Since both hikers and bikers follow the same trail, I wouldn't use two different ways to map one single trail, though. I feel a better practice would rather be using two relations--the first with route=hiking, and the second with route=mtb. The second relation could be created as a copy of the first (very practical from a mapping perspective), hence the two relations would share the same members, and the only difference between them would be in route=*. It's true you would end up with a duplicate relation, nevertheless you would still have one single way, which corresponds to reality, as you only have one physical trail.
Any thoughts?
--solitone 13:58, 21 November 2012 (UTC)
Yes there's no restriction on the number of relations you can attach to a particular element, even several of the same type (type=route). I'm usually quite anti relations, because they get over-used in many silly ways. Using relations is not the solution for all of these tagging problems (contrary to what some mappers seem to think!) For example it would be rather a messy mis-use to attach multiple relations onto animal cages. But in the case of overlapping hiking/biking routes, it's sensible yes. It's already quite common to use relations for routes, and this is an established reasonably elegant way of dealing with awkward overlaps. -- Harry Wood 15:18, 21 November 2012 (UTC)
As for animals in a cage, maybe this is an example where semi-colon value separators make more sense, a bit like the car service types. You're capturing lots of extra hyper-detail which is (perhaps) less likely to be consumed in a way which would require distinct parsing and machine processing of the different animals. But yes, potlatch will warn you.
-- Harry Wood 23:47, 20 November 2012 (UTC)
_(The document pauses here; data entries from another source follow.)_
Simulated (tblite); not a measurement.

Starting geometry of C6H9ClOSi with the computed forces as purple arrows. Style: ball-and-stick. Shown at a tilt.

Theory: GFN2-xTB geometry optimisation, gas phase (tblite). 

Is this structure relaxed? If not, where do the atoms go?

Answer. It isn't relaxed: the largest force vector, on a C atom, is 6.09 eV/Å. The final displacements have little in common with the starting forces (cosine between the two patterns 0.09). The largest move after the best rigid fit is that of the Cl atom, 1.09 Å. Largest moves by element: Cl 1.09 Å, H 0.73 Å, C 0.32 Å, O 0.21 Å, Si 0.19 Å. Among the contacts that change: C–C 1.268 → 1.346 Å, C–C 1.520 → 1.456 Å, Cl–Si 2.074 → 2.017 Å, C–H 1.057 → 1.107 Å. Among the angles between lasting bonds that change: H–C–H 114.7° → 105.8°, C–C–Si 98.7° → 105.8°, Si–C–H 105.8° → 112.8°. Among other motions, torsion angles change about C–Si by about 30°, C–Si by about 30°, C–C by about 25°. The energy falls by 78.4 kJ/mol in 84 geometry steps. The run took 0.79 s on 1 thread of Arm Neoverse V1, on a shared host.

The page suggests doubling of literal semicolons to escape them. That won't work, because

  • foo;;bar may either mean foo;bar or foo + (empty value) + bar
  • foo;;;bar may either mean foo; + bar or foo + ;bar or foo + (empty value) + (empty value) + bar

While empty values are certainly always useless, a leading or trailing semicolon may be desired sometimes, e.g. when an inscription on a stone ends with a ";" because the rest ot the text fell victim to weathering.

The usual way to escape special charaters is to use a dedicated escape character:
\; → ;
\\ → \
--Fkv (talk) 19:13, 23 January 2015 (UTC)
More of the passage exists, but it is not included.